The reviews are, umm, mixed. I love this one from the Chicago Sun-Times:
I once sat in a car forever waiting for my mom to come out of a grocery store. I thought that was the definition of "interminable." I had no idea "The Path to 9/11" was in my future.
This is what happens during 4 1/2 lonnnng hours of "Path." Terrorists talk about killing Americans for Allah. FBI and other security officials try to track them but fail. 9/11 happens.
You don’t say.
This is the most anticlimactic, tension-free movie in the history of terrorist TV.
It’s hard to fathom a brouhaha brewed over such a bore. ABC has received tens of thousands of letters — including one from Bill Clinton’s office — insisting "Path" is wildly inaccurate and should not air. But ABC still plans to air the two-part movie.

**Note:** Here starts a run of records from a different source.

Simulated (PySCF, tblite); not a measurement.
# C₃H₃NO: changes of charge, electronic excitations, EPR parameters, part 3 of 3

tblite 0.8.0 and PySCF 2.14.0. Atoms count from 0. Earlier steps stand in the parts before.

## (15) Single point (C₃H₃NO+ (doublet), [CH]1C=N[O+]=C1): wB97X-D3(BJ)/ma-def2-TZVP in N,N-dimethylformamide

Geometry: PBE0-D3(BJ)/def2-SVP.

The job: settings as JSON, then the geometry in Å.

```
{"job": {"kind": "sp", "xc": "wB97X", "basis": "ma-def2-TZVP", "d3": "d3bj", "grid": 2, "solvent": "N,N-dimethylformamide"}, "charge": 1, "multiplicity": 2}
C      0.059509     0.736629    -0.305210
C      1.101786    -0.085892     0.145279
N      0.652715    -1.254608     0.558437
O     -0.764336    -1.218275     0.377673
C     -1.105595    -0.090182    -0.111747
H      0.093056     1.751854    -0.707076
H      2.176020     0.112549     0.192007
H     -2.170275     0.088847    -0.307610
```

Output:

Controversy could boost viewership, except "Path" is the dullest, worst-shot TV movie since ABC’s disastrous "Ten Commandments" remake. It substitutes shaky handheld cameras and dumb dialogue for craftsmanship. It could not be more amateurish or poorly constructed unless someone had forgotten to light the sets.
An appalling secondary concern is the tone makes almost every pre-9/11 American look like a fool.
Look, there’s a security guard yawning while terrorists plant the 1993 bomb at the World Trade Center. How dare a security guard work while tired.
Oh, hey, there’s an airline agent checking in a 9/11 terrorist even though he has a carry-on bag. Stupid airline agents.
Excuse us all, writer Cyrus Nowrasteh and director David L. Cunningham, for not acting like Hitler Youth in the glory days before ordinary Americans knew commercial planes could be turned into missiles.
Idiots….
Ouch.
Interestingly, in this week's Sunday Post was a report that W, unlike Clinton, was demonstrably distracted from the hunt for bin Laden:
On the videotape obtained by the CIA, bin Laden is seen confidently instructing his party how to dig holes in the ground to lie in undetected at night. A bomb dropped by a U.S. aircraft can be seen exploding in the distance. "We were there last night," bin Laden says without much concern in his voice. He was in or headed toward Pakistan, counterterrorism officials think.
That was December 2001. Only two months later, Bush decided to pull out most of the special operations troops and their CIA counterparts in the paramilitary division that were leading the hunt for bin Laden in Afghanistan to prepare for war in Iraq, said Flynt L. Leverett, then an expert on the Middle East at the National Security Council.
"I was appalled when I learned about it," said Leverett, who has become an outspoken critic of the administration's counterterrorism policy. "I don't know of anyone who thought it was a good idea. It's very likely that bin Laden would be dead or in American custody if we hadn't done that."
As with the rest of reality, the true story's exactly backwards from the Disney/ABC version.